I have been envisioning what the past must have looked like for women. I think about all of the westbound pioneers, washing their clothes (and sometimes the clothes of 10 children) by hand, making bread everyday, keeping up on the cleaning, gardening, etc. Not to mention, the types of things that put everything on hold, like children getting sick. Then, I hear about these same saintly women actually getting involved in their communities, representing women’s suffrage, writing newsletters for women’s groups, and sometimes even working as nurses or midwives. It’s amazing to me since I feel like I’ve had a bad day just because I had to go grocery shopping for two hours. However, it also inspires me tremendously. I don’t want to do anything that takes me so much away from my children that they don’t consider me their primary caretaker. I want to do something I love, and I want to teach my children what the value of hard work looks like. I think if I have enough time to binge watch Psych twice a week, then I must have enough time to take a class, learn a new skill, or help someone else in need.
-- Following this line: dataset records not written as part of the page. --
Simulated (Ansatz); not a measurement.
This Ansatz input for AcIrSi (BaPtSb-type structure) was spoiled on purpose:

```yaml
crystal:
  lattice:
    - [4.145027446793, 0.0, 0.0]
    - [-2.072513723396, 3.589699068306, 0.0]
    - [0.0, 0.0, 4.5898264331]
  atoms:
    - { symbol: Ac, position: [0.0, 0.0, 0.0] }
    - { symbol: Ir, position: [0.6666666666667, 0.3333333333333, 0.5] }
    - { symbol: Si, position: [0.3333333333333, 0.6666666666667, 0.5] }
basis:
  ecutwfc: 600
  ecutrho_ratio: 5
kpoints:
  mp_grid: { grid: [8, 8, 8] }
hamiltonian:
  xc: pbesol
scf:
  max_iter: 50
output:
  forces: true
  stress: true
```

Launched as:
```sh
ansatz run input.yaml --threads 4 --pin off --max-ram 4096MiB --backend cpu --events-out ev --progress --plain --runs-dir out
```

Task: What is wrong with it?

I think that one of the greatest skills that my mother taught me was hard work. She had to work for our family, so many responsibilities fell on me and my older sister. I resented it at the time, but quickly learned how different my work ethic was compared to many of my friends because I had that experience. I think that my ability to work hard helps me progress in each facet of my life.
Maybe in a few years I won’t be as excited as I am now to take on added responsibility, but right now I am pretty ecstatic. I want to work hard, but mostly I want to feel that satisfaction that comes when I accomplish something because I worked hard.